Updated

One of Indonesia's top terrorism suspects went on trial Monday on charges of helping set up a terrorist training camp for a group that plotted attacks on foreigners and assassinations of the country's moderate Muslim leaders.

The trial of Abu Tholut began days after a hard-line cleric was sentenced to 15 years in prison for supporting the same jihadist camp.

Tholut, 50, is accused of procuring M16 assault rifles and other weapons for the camp, which was raided early last year in westernmost Aceh province, prosecutor Bambang Suharyadi told the West Jakarta District Court. Prosecutors are seeking the death penalty.

Arrested in December, Tholut is one of more than 120 alleged members of the "Tanzim Al Qaeda in Aceh" group to have been captured or killed since the camp was uncovered. More than 50 of those men have been sentenced to prison.

Radical Indonesian cleric Abu Bakar Bashir, co-founder of the al-Qaida-linked Islamist movement Jemaah Islamiyah, was last week sentenced to 15 years for supporting the camp.

Indonesia, the world's most populous Muslim nation, was thrust onto the front lines of the battle against terrorism in 2002, when Jemaah Islamiyah militants bombed two crowded nightclubs on the resort island of Bali, killing 202 people, many of them foreign tourists. There have been several attacks since then, but all have been far less deadly.

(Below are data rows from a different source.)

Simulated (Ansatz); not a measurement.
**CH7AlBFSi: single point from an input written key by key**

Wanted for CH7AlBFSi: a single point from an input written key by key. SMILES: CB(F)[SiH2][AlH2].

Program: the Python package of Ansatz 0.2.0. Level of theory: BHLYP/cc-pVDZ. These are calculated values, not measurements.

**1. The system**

Police have said the Aceh group was plotting Mumbai-style gun attacks on foreigners at luxury hotels in the capital of Jakarta and assassinations, including of President Susilo Bambang Yudhoyono, to punish the government for supporting the U.S.-led anti-terrorism fight.

Tholut, also known as Mustofa, became one of Indonesia's most wanted fugitives after master bomb-makers Noordin M. Top and Dulmatin were gunned down early last year in police raids.

He was convicted for involvement in a 2001 bomb blast at a shopping plaza in central Jakarta that wounded six, and he served five years of an eight-year sentence after getting remission for good behavior. Like dozens of other convicted Indonesian extremists, he returned to his terror network after he was released.

Nasir Abas — a former militant who has helped police track down and arrest several members of his network — said Tholut had been a combatant in Afghanistan and an "excellent instructor" who helped train Islamist militants in the southern Philippine region of Mindanao.